I thought one of the perks of dating some one who doesn’t have social media is that when it ends you not only don’t have to erase them from any thing but also don’t have to unfriend them. They essentially leave no mark at all.
Goodreads is arguably the most under appreciated form of social media. Constantly flying under the radar it’s a place to impress others with your superior intellect, validate your hot take on the latest NYT best seller, and just generally judge everyones taste in books.
I love Goodreads. My camera roll is full of books I stumbled across but didn’t buy because I already have three thousand books at home that I haven’t even started, or worse started and then forgot about.
It indulges both my need for organization (all my must-reads neatly categorized) and my slightly judgemental side (she is reading that?!omg)
So naturally I felt both attacked and slightly panicked when I saw one particular name in my newsfeed. Why on earth am I still friends with him on Goodreads?

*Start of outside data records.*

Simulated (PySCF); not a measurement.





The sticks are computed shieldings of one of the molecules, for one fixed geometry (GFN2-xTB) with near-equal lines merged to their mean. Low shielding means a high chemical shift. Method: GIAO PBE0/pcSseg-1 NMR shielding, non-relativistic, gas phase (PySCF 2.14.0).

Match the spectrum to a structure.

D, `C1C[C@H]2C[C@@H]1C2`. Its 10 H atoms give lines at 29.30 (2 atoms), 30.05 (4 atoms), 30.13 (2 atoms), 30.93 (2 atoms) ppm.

I didn’t think to delete him when we stopped seeing each other. But suddenly there it was. My one last connection to him.
Whats app messages archived. Numbers deleted. And then he pops up in my Goodreads. Of all places.
It didn’t end badly just awkwardly, so why would I delete him.
I should delete him.
And yet I can’t. I sat in front of the screen with the mouse hovering over the unfriends button but I never pressed it. Instead I went to his profile and read his reviews of books.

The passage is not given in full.